I feel like each of these and more instances all stem from wants and needs in cases that are valid, but the worry and pain came from looking shortsightedly. Not seeing that God is in control, he is working out his plan and will in the world. I want/ need X, I don't have it, WHAT THE CRAP GOD????
I feel like the whole time God is loving and caring for me, but also saying "My child, I have it under control and things are going to blow your socks off if you just wait and trust me."
Like a kid who wants to run and play across the street at the play ground a place that is good, but the parents say no cause a car is coming or they are not quite old enough to play on that piece of equipment. When we grow up we think we know it all, we can finally make those calls for ourselves, but how much more are we still like the kids that just want what looks cool, what is good, and sometimes just what we rationalize to be good, but God knows better.
Isn't that part of where our freedom in Christ comes from? We know that God will give us what we need. Not always what we want, but if we truly needed a sandwich to continue to believe he would give it. If we needed a rain, a nap, whatever he give is willingly and joyfully to us when we need it. But he also withholds to grow our faith, grow us as men and women of God, and/ or because he has something better that we need to wait to receive. And in the mean time we are free to serve and seek him!

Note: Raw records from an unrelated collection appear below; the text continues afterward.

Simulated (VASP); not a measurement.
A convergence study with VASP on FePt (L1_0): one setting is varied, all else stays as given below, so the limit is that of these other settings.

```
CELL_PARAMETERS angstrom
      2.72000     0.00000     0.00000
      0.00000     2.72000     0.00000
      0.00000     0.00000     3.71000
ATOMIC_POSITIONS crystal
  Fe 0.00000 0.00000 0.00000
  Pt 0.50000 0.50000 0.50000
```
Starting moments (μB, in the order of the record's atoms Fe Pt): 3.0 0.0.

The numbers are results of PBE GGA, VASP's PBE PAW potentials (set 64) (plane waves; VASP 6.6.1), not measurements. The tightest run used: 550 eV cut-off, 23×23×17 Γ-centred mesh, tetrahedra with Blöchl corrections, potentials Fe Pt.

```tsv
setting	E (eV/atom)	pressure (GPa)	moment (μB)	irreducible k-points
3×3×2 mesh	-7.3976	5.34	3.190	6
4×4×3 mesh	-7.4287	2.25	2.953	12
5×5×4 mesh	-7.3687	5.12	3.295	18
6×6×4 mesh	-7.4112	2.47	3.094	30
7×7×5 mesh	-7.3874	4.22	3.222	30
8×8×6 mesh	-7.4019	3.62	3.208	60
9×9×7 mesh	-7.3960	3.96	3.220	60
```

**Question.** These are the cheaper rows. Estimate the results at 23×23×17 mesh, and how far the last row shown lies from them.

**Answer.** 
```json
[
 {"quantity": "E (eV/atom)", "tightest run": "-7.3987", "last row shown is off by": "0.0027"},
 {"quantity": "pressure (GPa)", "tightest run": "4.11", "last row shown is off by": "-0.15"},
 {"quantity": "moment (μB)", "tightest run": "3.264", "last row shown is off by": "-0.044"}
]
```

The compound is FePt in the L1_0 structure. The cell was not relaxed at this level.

I grew a lot from this year, and being me I don't regret anything, but rejoice in the growth I see from it (at least that is what I say over and over until I feel it).
Thank you God that your point of view is greater than ours, that in small ways you let us get glimpses of your point of view. And that we can trust in you having that view and love of us to care for us better than we can.
Thursday, June 19, 2008
I agree...
So if I stand let me stand on the promise
That you will pull me through
And if I can't, let me fall on the grace
That first brought me to You
And if I sing let me sing for the joy
That has born in me these songs
And if I weep let it be as a man
Who is longing for his home
~Rich Mullins "If I Stand"
So every few months I end up going back to my 90s Christian Contemporary that I listened to in Middle and High School. Every time I find songs that encourage or touch me where I am. It is weird to think stuff that I heard a while back can still affect me.
Thanks God!
Sunday, June 8, 2008
Kathryn's Wedding
The next day I got to have a lot of great conversations and just hang out time with Jeremy, Dan, Catherine, and Jenny; and got to see Drew, Erin, and Kathryn a little though due to other obligations not as much time with those three, Oh and of course Marshall and Diane it was awesome to get to see them too!! I feel like the time we got to spend with the GUPY 07 crew was a needed breath of fresh air for all of us. And I know that for Jeremy, Jenny, and myself it was especially encouraging.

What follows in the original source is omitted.